Cyclone Fani Batters India

The powerful storm made landfall in India on Friday morning.

Reports of destruction, and possibly deaths
A relief official for the state of Odisha, where the cyclone made landfall, said Friday afternoon that many trees had been uprooted and houses destroyed, and that there had been unverified reports of deaths. The official, Pravat Ranjan Mohapatra, said the situation would be clearer in a few hours. NDTV, a major Indian news network, reported that three people had been killed.

Along India’s coast, streets were largely empty as residents heeded warnings from the India Meteorological Department to stay indoors.

“In Bhubaneswar, we are all indoors,” said Jagdish Chandra Rout, head of communications for Gopalpur Port Limited. “Nobody is visible on the road, nothing is moving on the road.”

Mr. Rout said he felt the area was much better prepared for the storm than in 1999, when more than 10,000 people died in a cyclone.

“We feel that yes, we may have some difficult days ahead, but no panic,” he said. “We are prepared, we know what is coming when and where.”

In Puri, winds and rainfall were increasing, said Bishwajit Panda, a 19-year-old college student.

“We fear that our house should not be damaged, our shop should not be damaged, some tree should not fall on house, electric pole should not fall on shop,” he said. “We live in fear. During the days of cyclone it is the life of fear we live.”

A cyclone relief shelter in Puri on Friday.
Credit
Dibyangshu Sarkar/Agence France-Presse — Getty Images


Mass evacuations in India and Bangladesh

The Indian authorities evacuated more than a million people from parts of the nation’s eastern coast this week.

Using television, loudspeakers, radio and text messages to warn residents about the dangers of the storm, India’s disaster relief agency and meteorological department warned of the “total destruction” to thatched huts in some districts, major damage to roads, the uprooting of power poles and the potential danger from flying objects.

Cyclone Fani is forecast to drop as much as eight inches of rain on northern parts of the state of Andhra Pradesh and on the state of Odisha.

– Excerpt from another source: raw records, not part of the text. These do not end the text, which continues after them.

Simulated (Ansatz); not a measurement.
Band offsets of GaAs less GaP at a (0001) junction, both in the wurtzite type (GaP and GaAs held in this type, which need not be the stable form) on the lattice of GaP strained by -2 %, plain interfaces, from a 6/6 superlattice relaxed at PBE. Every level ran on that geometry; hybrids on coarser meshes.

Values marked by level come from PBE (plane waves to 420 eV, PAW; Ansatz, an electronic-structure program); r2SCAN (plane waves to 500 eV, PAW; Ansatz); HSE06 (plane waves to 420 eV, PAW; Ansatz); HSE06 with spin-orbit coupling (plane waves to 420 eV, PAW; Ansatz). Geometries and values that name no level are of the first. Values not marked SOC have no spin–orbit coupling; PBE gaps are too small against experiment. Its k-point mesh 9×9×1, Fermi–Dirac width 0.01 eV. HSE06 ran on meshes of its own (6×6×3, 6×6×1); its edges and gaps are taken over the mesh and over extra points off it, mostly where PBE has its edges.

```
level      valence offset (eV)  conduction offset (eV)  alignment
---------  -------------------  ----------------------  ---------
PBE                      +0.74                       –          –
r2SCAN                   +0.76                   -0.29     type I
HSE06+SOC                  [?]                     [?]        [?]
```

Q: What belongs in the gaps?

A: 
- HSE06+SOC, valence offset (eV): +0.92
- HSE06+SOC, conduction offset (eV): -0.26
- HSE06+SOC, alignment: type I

Schools have been closed, fishermen asked to keep off the water and tourists urged to leave the city of Puri, a Hindu pilgrimage site where an elaborate, centuries-old temple could be at risk of severe damage. Airports in the cyclone’s path were closing and hundreds of trains have been canceled.

Along Odisha’s coast, more than 850 storm shelters have been opened, said Bishnupada Sethi, the state’s special relief commissioner. Each can hold about 1,000 people, along with livestock.

“People are reluctant to leave their homes, though, which is problematic,” Mr. Sethi said on Thursday.

In Bangladesh, as the storm approached on Friday the government said it had evacuated half a million coastal residents to shelters by 11 a.m.

The government there, similarly, suspended fishing operations, closed ports and ordered an early harvest of rice crops.

Cyclone’s effects felt on Mount Everest
The cyclone was affecting the weather as far away as Mount Everest, where climbers on their way to the summit turned around after conditions worsened.

At Camp 2, 21,000 feet above sea level, climbers reported an increase in cloud cover and moisture, and high winds tore apart tents. Many climbers from higher up the mountain began making their way down to Base Camp, at 17,600 feet above sea level.

Nepal’s Ministry of Home Affairs banned helicopters from flying in high mountain areas through the end of the weekend and issued a warning to mountaineers and trekkers on the mountain. More than 1,000 people, including climbers, high-altitude guides, support staff and government officials, have reached Everest Base Camp since the spring climbing season began in March.


A history of devastating cyclones

The Bay of Bengal has experienced many deadly tropical cyclones, the result of warm air and water temperatures producing storms that strike the large populations along the coast.

Officials said Cyclone Fani could be the most powerful to strike India since 1999, when a cyclone lingered for more than a day over India’s eastern coast, flooding villages, blowing apart houses and ultimately killing more than 10,000 people.

Since that storm, the authorities in the region have significantly improved disaster preparation and response capabilities, strengthening coastal embankments and preparing evacuation routes, according to a World Bank report. Subsequent major storms have resulted in far fewer deaths.

The state of Odisha was much better prepared for Cyclone Phailin in 2013. About one million people were evacuated, more than twice as many as in 1999, and the storm killed 45 people, the World Bank said.

“All of these efforts bore fruit when Cyclone Phailin made landfall,” the report said.

Cyclone Fani could still bring severe dangers to the region, however, threatening flooding in inland river basins, depending on its path, in the Ganges River delta region, where the Indian city of Kolkata is home to millions.

In 2007, Cyclone Sidr killed at least 3,000 people in nearby Bangladesh, and in 1991, a cyclone killed at least 1,000 there and left millions homeless. In 1970, the so-called Great Bhola Cyclone drove a tidal wave into what was then East Pakistan, in a disaster that killed an estimated 300,000 people, according to the World Meteorological Organization’s World Weather & Climate Extremes Archive.

“Unfortunately this region, especially the delta area, has produced the highest death tolls from tropical cyclones on the planet,” said Mr. Herndon, the storm researcher. “Many people live in regions barely above sea level.”

And Cyclone Fani has already proved “one of the most intense in the past 20 years,” according to Clare Nullis, a spokeswoman for the World Meteorological Organization.